ELEVATING a singularly unprincipled liar and prodigious philanderer to the highest political office in the land is hardly a novelty nowadays. If anything, Britain has been somewhat late in coming to the party. But a nation seemingly bent on inflicting self-harm could hardly have done better.
Barring divine intervention, Boris Johnson will today take over as prime minister from Theresa May. The fact that this blustering buffoon was picked for the post by less than one per cent of the electorate is par for the course under the Westminster model of ‘democracy’. What should provide far greater cause for alarm is how unrepresentative this segment of the population — overwhelmingly white, rich, male and mostly past middle age — is of the wider British population.
There is, thankfully, no guarantee of an extended tenure for Johnson. A sizeable rump of MPs and ministers within his Conservative Party seem to realise how damaging an exit from the European Union (EU) without a ratified deal would be to their nation. An immediate vote of confidence is unlikely, though. Britain’s parliament goes into its summer recess tomorrow. Its attitude when it reconvenes in September — just weeks before the scheduled date for Brexit at the end of October — will depend to a considerable extent on what Johnson manages to achieve, or not, in the interim.
Boris Johnson is unlikely to make Britain great again.
In his final appearance at leadership hustings with Jeremy Hunt — the current foreign secretary, whose second place in votes by Tory MPs was guaranteed by strategic voting aimed at sidelining Michael Gove, a contestant the front runner was less willing to go up against — Johnson waved a kipper in the air as a clinching argument against an organisation that compelled a fisherman on the Isle of Man to ship his catch to mainland Britain with an ice pack.

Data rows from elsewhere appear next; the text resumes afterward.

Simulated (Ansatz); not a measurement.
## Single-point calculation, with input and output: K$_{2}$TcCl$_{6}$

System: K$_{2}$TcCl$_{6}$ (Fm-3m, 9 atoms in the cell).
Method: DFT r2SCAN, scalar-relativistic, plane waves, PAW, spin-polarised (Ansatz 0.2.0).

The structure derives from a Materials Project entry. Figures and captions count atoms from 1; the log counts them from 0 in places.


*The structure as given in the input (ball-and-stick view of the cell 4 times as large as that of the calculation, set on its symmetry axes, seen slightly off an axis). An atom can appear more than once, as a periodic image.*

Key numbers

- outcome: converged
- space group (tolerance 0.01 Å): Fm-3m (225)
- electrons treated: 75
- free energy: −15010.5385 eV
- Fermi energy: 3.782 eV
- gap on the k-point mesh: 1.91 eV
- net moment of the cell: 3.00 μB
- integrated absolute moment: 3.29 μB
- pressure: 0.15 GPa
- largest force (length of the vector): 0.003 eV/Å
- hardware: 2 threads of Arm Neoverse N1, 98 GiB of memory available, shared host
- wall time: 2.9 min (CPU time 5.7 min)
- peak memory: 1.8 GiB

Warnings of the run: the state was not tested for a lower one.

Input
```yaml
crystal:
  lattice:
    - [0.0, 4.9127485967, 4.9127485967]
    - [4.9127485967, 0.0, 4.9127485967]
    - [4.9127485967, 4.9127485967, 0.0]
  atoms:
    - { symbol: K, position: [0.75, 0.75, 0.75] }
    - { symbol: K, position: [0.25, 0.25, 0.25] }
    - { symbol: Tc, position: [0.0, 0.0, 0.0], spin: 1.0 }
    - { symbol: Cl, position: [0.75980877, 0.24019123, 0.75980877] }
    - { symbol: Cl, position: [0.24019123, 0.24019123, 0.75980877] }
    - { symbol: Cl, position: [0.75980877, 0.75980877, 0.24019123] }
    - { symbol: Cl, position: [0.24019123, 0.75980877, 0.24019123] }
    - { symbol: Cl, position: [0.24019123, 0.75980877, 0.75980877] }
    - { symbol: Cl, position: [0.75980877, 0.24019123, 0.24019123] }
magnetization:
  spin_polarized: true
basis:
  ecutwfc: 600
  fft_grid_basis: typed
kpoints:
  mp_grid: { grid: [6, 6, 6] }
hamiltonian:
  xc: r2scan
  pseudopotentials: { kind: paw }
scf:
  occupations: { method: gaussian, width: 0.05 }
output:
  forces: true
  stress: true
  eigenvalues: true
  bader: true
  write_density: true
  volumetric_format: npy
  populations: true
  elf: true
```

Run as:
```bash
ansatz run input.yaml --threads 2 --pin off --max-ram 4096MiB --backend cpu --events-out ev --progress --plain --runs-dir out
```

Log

That might have resonated but for the fact that the Isle of Man is not part of the EU, and the regulation was introduced by London rather than Brussels. It is of a piece, though, with the fallacious reports Johnson filed as The Daily Telegraph’s correspondent in the Belgian capital in his 20s, notably a blatant untruth about European bureaucrats bending over bananas to determine the angle of their curve. It could have worked as satire, but it was filed as fact.
His editor at the time, Max Hastings, declared in a recent column: “The Tory party is about to foist a tasteless joke upon the British people. He cares for nothing but his own fame and gratification … There is room for debate about whether he is a scoundrel or mere rogue, but not much about his moral bankruptcy, rooted in a contempt for truth.”
That could be mistaken as a description of the US president, and Donald Trump’s unseemly enthusiasm about Johnson’s imminent crowning is hardly surprising. There is equally little cause for shock in the recent revelation that Trump’s former ideological guru Steve Bannon — who moved on from his White House assignment to coordinating the European far right — offered his advice to Johnson when the latter quit May’s cabinet a year ago, describing her Brexit deal as excrement (which didn’t prevent him from voting for it in parliament).
It is difficult to disagree with those who see Johnson as the worst possible manifestation of British — or more specifically English — privilege and elitism. He is by no means the only Eton and Oxbridge alumnus who has considered himself born to rule, and this week his blond ambition reaches its apogee. Yet many Brexit-minded Britons considered themselves part of a revolt against precisely the sort of forces that Johnson represents.
In her valedictory speech at the farewell drinks she hosted in Downing Street for members of her party and Northern Ireland’s reactionary Democratic Unionists, Theresa May declared to her guests that their priority was to prevent Jeremy Corbyn from taking up residence in No. 10.
Separately, Johnson has also been paraded as standing as the best candidate for exorcising the prospect of a Corbyn prime ministership, often by the very same folk who argue that the Labour Party doesn’t stand a chance with him at its helm. Many Labour MPs seem equally averse to the idea of a government that seeks to reverse at least some of the damage done to Britain under the neoliberal aegis of Margaret Thatcher and her favourite successor, Tony Blair.
At its root, the concerted campaign against Corbyn-led Labour has less to do with its ambiguity over Brexit or its antipathy towards the Netanyahu regime than it does with a domestic agenda that resonates with much of the electorate but threatens the very interests that Boris Johnson represents. There is at least a chance that the latter’s advent as prime minister could turn out to be the ideal argument for a socialist alternative. I’ll be keeping my fingers crossed.